And then overall, the streamlined and more efficient organization that we have today, relative to where we were before, is starting to feed through in terms of both costs, but also I think performance. Also in terms of safety and environmental performance, I think the whole efficiency of the organization and the streamlining of the organization is actually leading to better results there, as well. We're exceeding all of our safety and environmental and social performance targets. On production, whilst overall, production has been impacted by the Jubilee turret, the team have been working real hard through the year, to try and maximize, safely, production from Jubilee. That's leading to a projection or a forecast for the second half of the year, of about 85,000 barrels a day, for Jubilee. That's within the constraints I'll talk about when I come on and talk about the Jubilee turret project.

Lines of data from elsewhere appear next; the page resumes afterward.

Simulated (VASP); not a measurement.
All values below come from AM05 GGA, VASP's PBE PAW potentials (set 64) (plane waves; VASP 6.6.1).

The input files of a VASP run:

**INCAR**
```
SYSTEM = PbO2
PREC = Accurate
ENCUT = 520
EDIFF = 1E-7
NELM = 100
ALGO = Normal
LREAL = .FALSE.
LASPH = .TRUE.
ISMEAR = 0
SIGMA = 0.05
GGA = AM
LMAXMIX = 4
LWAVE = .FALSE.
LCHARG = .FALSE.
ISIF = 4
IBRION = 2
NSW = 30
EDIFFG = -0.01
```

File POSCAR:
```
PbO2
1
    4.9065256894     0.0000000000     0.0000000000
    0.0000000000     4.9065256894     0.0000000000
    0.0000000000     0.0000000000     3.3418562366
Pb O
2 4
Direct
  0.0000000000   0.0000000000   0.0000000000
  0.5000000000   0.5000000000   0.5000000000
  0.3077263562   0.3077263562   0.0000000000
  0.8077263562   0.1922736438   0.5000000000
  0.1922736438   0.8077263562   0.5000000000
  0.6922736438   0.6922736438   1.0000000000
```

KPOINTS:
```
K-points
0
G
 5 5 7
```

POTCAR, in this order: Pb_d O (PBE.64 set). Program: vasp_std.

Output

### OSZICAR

And then I'll talk about the constraints and the actual implications on production, in a little bit more detail. So whilst we have insurance coverage, not all of the partners within the partnership have that insurance, the BI insurance coverage. Therefore, as you'd expect, we as a team, are trying to do everything we can to maximize the barrels through the facility, while we work through that project. TEN will start imminently, we'll talk about that. We expect that to start to ramp up in the second half of the year, reaching capacity or thereabouts, towards the end of the year. And then, as you know, we've got the ITLOS ruling which means we'll not be drilling in 2017, but we do expect, even without additional wells, to be well above 60,000 barrels a day in 2017. Central West Africa, you probably notice has got a higher decline than you would have seen in previous projections. That's really just a direct correlation with the amount of capital we're spending.
If you recall, we used to spend about $200 million a year. That has been - we basically choked that back to about $100 million. We were projecting $100 million. Actually, in reality, our operators have pulled that right down to about $50 million, so right now this year, we're spending about $50 million in Central West Africa. We expect similar expenditure next year and of course, as you'd expect, that feeds through to a higher decline rate. The important thing to recall is that we do have the ability to turn that around, because there are plenty of incremental projects there. Overall, you can see from the project, when we take into account our expectations with regard to the business interruption coverage, then we're heading to a guidance of 62,000/68,000 barrels this year for West Africa and heading up towards low 90,000s, as we get to 2017 and 2018.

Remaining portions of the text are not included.